Strong performances, direction make “Menagerie” worth looking into

Maybe it was easy. After all, the work of Tennessee Williams is compelling, and “The Glass Menagerie” is a beautiful play. But regardless of how easy or difficult it is to bring Williams’s classic to life, the creative team at Kansas University Theatre pulled it off brilliantly.

The story concerns the Wingfield family — mother Amanda (Gail Trottier), daughter Laura (Jaquelyn Koester) and son Tom (Matt Crooks). Tom serves as a narrator and character in the story and is a semi-autobiographical version of Williams. Set in 1937 St. Louis, the play follows the family’s struggle to stay afloat in the waning days of the Depression. Tom works at a warehouse but dreams of adventure. Laura is crippled and “painfully shy.” No man has ever shown interest in her, and Amanda fears she will become a spinster. Amanda had many men when she was young, but chose poorly — her husband left her and the children, although his picture still dominates the family sitting room.

Amanda begs Tom to find Laura a suitor, and he does — a man he knows at work, who just happens to be the only guy Laura ever wanted, a memory from high school come to life. But when this Gentleman Caller (Ben Sullivan) does come to dinner, the results are both wondrous and disastrous.

Trottier, a costume shop cutter/draper with University Theatre makes her onstage debut at KU with a tour de force performance as the overbearing, over-worrying Amanda. Trottier dives into the role with abandon, bringing perfectly to life the meddling mother who means well but only makes her children’s lives harder.
Crooks is good as the frustrated, would-be writer. He brings the quiet desperation of Tom out subtly, not overdoing it. We feel the character’s pain without drowning in it.

Likewise, Sullivan is perfect as the glad-handing Gentleman Caller. He projects the façade of having it all worked out, when, really, he’s just as lonely as Tom and Laura.

Koester’s performance is outstanding. She’s mastered the trick of acting without having lines. She is compelling to watch when the other characters are talking about her. It’s obvious she hears them, reacts to what they say without responding verbally. She uses body language to give us the shy, frightened cripple who doesn’t dare to dream the popular boy from school could be interested in her. And when she does accept the Gentleman Caller’s advances only to have her hopes dashed, Koester says everything with her face and body that Williams doesn’t give her lines to say.

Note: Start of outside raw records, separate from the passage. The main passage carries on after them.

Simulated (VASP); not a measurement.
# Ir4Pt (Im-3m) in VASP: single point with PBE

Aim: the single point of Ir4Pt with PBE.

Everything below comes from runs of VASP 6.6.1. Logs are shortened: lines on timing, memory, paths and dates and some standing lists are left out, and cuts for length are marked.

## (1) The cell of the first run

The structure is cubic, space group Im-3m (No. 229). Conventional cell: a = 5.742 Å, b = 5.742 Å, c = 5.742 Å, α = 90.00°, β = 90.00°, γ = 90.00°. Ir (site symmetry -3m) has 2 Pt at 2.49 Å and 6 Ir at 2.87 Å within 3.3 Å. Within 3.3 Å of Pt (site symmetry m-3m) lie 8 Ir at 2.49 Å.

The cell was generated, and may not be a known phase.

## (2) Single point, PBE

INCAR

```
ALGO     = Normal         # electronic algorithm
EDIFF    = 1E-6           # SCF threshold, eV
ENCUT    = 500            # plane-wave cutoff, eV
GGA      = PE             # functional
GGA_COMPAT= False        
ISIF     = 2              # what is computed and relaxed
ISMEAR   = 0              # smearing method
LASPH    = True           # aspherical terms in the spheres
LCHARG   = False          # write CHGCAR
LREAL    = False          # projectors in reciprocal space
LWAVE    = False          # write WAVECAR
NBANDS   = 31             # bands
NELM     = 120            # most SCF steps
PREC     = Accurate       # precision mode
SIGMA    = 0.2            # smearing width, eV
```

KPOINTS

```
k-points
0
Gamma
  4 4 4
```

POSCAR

Jack Wright’s direction finds the humor in the script. There are a number of laugh-out-loud moments Wright skillfully draws out to break the tension of the misery of these three people who dream of something better for themselves. His tutelage of the actors pays off in the strong performances of each. His eye for detail creates nice uses of light and music to enhance the special moments the script provides.

It may have been easy to create such magic given the beauty of Williams’s words. But great theatre is a combination of a strong script and stronger performances. Wright and the cast of “The Glass Menagerie” give us both.